# How to deal with logical gates which map Logical Paulis to non-Pauli products?

I am trying to figure out the action of logical gates on quantum codes. I am trying to check the logical operations that the logical gate performs on the code.

I can do it in simple cases, for example in the Steane code: $$\bar{X}=XXX$$ and $$\bar{Z}=ZZZ$$ are the logical operators. We know that $$H$$ maps $$X$$ to $$Z$$, meaning that if $$U=HHH$$ is to implement a logical Hadamard then we require $$U$$ maps $$\bar{X}$$ to $$\bar{Z}$$ i.e $$U\bar{X}U^{\dagger}=\bar{Z}$$.

However, I do not understand how to do this in more complex cases, say for example where we have $$U$$ is a tensor product of $$T$$ gates, which map pauli $$X$$ gates to non-Pauli $$SX$$ gates. Then $$U\bar{X_{i}}U^{\dagger}$$ results in tensor products of $$SX$$ and $$I$$ (or if $$U$$ consists of tensor products of $$T$$ and $$T^{\dagger}$$, then $$U$$ maps logical $$X$$ state $$\bar{X_{i}}$$ to a tensor product of $$SX$$ and $$S^{\dagger}X$$).

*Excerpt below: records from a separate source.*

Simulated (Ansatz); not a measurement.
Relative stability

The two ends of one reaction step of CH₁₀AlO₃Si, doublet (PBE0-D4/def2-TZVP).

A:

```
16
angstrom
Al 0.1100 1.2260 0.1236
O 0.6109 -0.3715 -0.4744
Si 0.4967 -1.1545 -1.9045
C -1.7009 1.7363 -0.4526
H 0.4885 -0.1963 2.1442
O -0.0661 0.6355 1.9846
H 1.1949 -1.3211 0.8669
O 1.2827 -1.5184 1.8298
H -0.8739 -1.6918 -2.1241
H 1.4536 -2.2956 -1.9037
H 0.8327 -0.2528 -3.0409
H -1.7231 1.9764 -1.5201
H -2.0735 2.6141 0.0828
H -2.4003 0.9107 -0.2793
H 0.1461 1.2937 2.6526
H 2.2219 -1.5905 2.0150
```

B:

However, the tensor product of $$SX$$ (and maybe $$S^{\dagger}X$$) does not correspond to another logical operator of the code (as all the logical operators are obtained from different combinations of $$\bar{X_{i}}, \bar{Z_{j}}$$ (meaning that the logical states are all Pauli products).

How do we deal with figuring out the effect on logical operators in cases such as these, where they map logical states to states outside of the Pauli group?